The Bentonville-based retailer said its latest technology-based initiative will be known as Store No 8, taking its name from an early Wal-Mart store that was home to experimentation under founder Sam Walton. The business incubator will invest in and partner with entrepreneurs, early-stage startups, venture capitalists and academics, focusing on retail technology innovation in areas like robotics, virtual and augmented reality, machine learning and artificial intelligence.

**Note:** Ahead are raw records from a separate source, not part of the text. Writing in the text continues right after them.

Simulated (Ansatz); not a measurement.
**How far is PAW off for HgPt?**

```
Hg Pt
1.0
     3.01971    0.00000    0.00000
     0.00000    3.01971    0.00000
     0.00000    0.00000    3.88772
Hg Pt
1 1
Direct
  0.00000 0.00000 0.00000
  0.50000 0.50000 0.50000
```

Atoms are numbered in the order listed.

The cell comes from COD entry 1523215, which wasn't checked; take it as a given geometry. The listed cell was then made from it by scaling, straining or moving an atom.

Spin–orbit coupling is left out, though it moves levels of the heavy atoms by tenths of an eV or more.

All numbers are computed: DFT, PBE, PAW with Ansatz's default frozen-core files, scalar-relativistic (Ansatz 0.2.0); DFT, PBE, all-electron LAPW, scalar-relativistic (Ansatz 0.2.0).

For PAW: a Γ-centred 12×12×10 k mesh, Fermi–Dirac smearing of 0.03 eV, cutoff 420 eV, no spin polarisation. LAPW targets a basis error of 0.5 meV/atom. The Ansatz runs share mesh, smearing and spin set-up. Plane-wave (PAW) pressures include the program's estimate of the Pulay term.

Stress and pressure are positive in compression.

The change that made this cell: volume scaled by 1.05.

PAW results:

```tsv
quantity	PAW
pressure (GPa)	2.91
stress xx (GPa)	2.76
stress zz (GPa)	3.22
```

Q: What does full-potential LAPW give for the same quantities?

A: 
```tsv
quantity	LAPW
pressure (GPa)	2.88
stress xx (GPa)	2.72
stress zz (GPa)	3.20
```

Marc Lore, Wal-Mart's U.S. e-commerce chief, announced plans for Store No 8 during an appearance at the 2017 Shoptalk retail and e-commerce conference in Las Vegas this week. The incubator will operate as a stand-alone entity within Wal-Mart and give startups the freedom to operate without the constraints of short-term expectations, according to spokesman Ravi Jariwala.

"What we want to be able to do is find and either incubate or invest in entrepreneurs or early-stage startups or partner with [venture capitalists] and academics and give them enough white space and enough time to be able to grow and develop and get bigger and get better," Jariwala said. "Then, at the right time, our eye is always towards how do we very seamlessly ingest this technology back into the Wal-Mart e-commerce enterprise and apply it to our customer experience."

Establishing the hub is another example of Wal-Mart's strategic shift under CEO Doug McMillon, who said last October that the retailer would begin to look more like a tech company.

Wal-Mart acquired e-commerce company Jet.com for $3.3 billion last year and placed Lore in charge of its U.S. e-commerce operations. In the past six months, Lore has restructured Wal-Mart's e-commerce organization and introduced programs like two-day free shipping on 2 million items. Lore also has led Wal-Mart's acquisitions of e-commerce companies aimed at growing its product assortment and expand the customer base.

Wal-Mart purchased online retailers ShoeBuy.com and Moosejaw earlier this year. Last week, the company completed the acquisition of women's fashion retailer ModCloth. Each site continues to operate under its own name, but its leader has been placed in charge of their respective categories across Wal-Mart's U.S. e-commerce platforms.

"We're behind, and we need to catch up," Lore said while speaking at a Code Commerce gathering of executives, entrepreneurs and investors in Las Vegas on Monday night. "We've seen what these acquisitions have done to the business. It's definitely been a nice surge in the categories that we've been acquiring, and we'll continue to do it."

Annibal Sodero, an assistant professor at the University of Arkansas Sam M. Walton College of Business, said the company's strategy of acquiring companies that are established in e-commerce is a necessity as Wal-Mart aims for rapid growth in its online business. But the latest step -- establishing the incubator in Silicon Valley -- is an important move because it will allow the company to "better assess the potential of what is going to happen" in retail innovation.

"In the short run, they need to pursue the acquisition strategy," Sodero said. "In the long run, it's really a strategy of nurturing and honing and developing something within the organization through the incubator. That's a great idea, and I really applaud them for doing that."

Store No 8 will be led by Seth Beal, Wal-Mart's senior vice president of incubation and strategic partnerships.

Beal will be joined by Katie Finnegan, who was previously the head of corporate development at Jet.com.

Wal-Mart declined to divulge how much capital Store No 8 plans to deploy as it identifies and invests in startups. Jariwala said the company has been investing in innovations and emerging technology as it undergoes a digital transformation. The goal of the incubator is to identify the "right innovations and entrepreneurs" and carve out space for them to develop ideas that might not be ready for prime time but could ultimately transform commerce.

Carol Spieckerman, a retail consultant and president of Spieckerman Retail, said that creating Store No 8 is a perfect complement to Wal-Mart's steady stream of platform and brand acquisitions.

She said it will give Wal-Mart a chance to "buy, build or bridge its way to inevitable innovations" in retail.

"The fact is that all kinds of capabilities are out there, yet retailers are exploring and adopting at a snail's pace," Spieckerman said. "Store No 8 marks a major, intentional shift on Wal-Mart's part that could put it ahead of the pack. So many retailers are struggling right now and just don't have the resources to invest in building out their platforms on multiple fronts. Wal-Mart has the deep pockets and is no longer sitting on its assets."